Piping email to PHP

Discussion in 'Installation/Configuration' started by rinu, Feb 6, 2017.

  1. rinu

    rinu New Member

    I've been trying for ages to get a simple pipe to work but no luck so far. It's been several days of trying.
    What I had on my old server (now deleted) was a simple custom rule on an email account. It said
    Code:
    to "|/usr/bin/php /path/to/my/script.php"
    It worked perfectly before but I can't figure it out on the new server. That is Maildrop syntax, which Sieve does not support at all. The default in ISPConfig however is Sieve. I tried to change to Maildrop by changing "virtual_transport" to "maildrop" in /etc/postfix/main.cf. Which results in something like "maildrop[11480]: Temporary authentication failure." in /var/log/mail.log.
    I have to switch the config back to "dovecot" after testing to make my incoming email work again.

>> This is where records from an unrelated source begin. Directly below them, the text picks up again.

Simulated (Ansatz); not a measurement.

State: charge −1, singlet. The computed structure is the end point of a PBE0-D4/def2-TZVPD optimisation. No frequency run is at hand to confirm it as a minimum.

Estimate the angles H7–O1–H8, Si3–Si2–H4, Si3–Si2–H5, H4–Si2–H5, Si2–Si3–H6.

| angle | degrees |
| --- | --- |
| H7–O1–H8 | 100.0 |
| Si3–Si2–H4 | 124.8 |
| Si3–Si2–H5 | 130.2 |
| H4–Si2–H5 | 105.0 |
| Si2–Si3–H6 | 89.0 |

    I even tried the Sieve pipe plugin but unfortunately it's a dead end. Will not compile on Ubuntu 16.04.
     
  2. Jesse Norell

    Jesse Norell Well-Known Member Staff Member Howtoforge Staff

    As you found out, sieve does not support executing external commands without a proprietary extension. For dovecot you have 'execute', 'filter', and 'pipe' - if pipe didn't work for you, look at the other two. If none of those work, you'll have to call the program in another way outside of sieve (eg. postfix aliases support a pipe like that so maybe copy the message to an alias, or you could setup a postfix transport to run your command and call it that way).
     
  3. rinu

    rinu New Member

    I think I tried both the alias and a new transport but neither of them worked. It's probably just me being stupid and missing a line of config somewhere but I tried following several tutorials/guides and got nowhere. If you're familiar with either method, could you please try explaining how they work? At this point I'm willing to try anything that works.
     
  4. Jesse Norell

    Jesse Norell Well-Known Member Staff Member Howtoforge Staff

    The alias route is quite simple, just put something like this in /etc/aliases:
    Code:
    myscript: '| /path/to/my/script.php'
    Then forward your mail (eg. via your sieve script) to myscript@localhost or [email protected] (some hostname that hits the local transport).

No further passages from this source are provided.